By way of background, I note that private rents - as measured by the Consumer Price Index - rose nationally by just over 9 per cent in the 12 months to April of this year. However, this follows a fall of over 25 per cent between 2008 and late 2010. The Private Residential Tenancies Board's rental index, which provides a geographical breakdown of trends in the residential rental market, shows that monthly rent levels were up by 7.6 per cent on a mix-adjusted basis in Dublin in the year to Q4 2013. However, rents in Dublin still remain more than 15 per cent below their level in Q4 2007 (the peak in Dublin), with rents outside Dublin down 25 per cent over the same period.

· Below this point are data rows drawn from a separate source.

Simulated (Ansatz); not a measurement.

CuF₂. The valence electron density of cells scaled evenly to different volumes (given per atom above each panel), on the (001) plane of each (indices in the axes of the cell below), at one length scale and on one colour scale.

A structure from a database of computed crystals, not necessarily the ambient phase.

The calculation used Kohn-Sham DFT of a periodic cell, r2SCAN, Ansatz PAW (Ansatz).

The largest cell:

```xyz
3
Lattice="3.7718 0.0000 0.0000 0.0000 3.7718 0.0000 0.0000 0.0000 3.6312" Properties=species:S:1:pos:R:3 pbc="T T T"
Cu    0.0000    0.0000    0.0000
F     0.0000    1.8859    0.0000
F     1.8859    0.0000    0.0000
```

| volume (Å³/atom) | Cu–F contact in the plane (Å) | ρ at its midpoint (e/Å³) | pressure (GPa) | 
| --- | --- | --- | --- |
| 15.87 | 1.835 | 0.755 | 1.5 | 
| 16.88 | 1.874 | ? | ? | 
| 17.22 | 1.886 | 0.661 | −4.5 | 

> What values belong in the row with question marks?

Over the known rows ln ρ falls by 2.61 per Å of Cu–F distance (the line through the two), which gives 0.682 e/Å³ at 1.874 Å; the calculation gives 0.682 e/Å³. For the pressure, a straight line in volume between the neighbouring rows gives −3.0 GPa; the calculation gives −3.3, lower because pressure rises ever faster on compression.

In the year to March, residential property prices, at a national level, increased by 7.8 per cent according to the latest available residential property price index from the Central Statistics Office. When assessing the recent pick-up in house prices it should be remembered that residential property prices fell by just over 50 per cent from peak-to-trough and that residential property prices nationally are still 46 per cent lower than their highest level in September 2007. In Dublin, residential property prices as measured by the index remained unchanged in March and were 14.3 per cent higher than a year earlier. As a result, Dublin residential property prices are currently approximately 50 per cent below their peak in early 2007. This is the background against which any appreciation in house prices must be assessed.
The Deputy will also be aware that the property bubble up to 2007 was concurrent with a dramatic and unsustainable increase in mortgage lending. As indicated in the recently published Construction 2020 Strategy: A Strategy for A Renewed Construction Sector, mortgage lending decisions must be undertaken on a sustainable and prudential basis by financial institutions and conform fully to regulatory requirements, both in relation to the financial institution itself, and also with regard to the safeguarding of the borrower's interests. My Department is party to a range of actions in the Strategy which addresses among other issues: housing supply, with a particular focus on planning issues; appropriate and sustainable development financing; transparent and sustainable mortgage lending; the application of the tax code to the construction and property sectors; as well as addressing legacy issues associated with the property bubble. The Deputy will find these actions detailed in the Construction 2020 Strategy publication.
In summary, I wish to assure the Deputy that my Department will continue to closely monitor developments in the property and rental markets. I am also satisfied that actions set out in the Government's Construction 2020 strategy represent a comprehensive response to the challenges facing the property and construction sectors.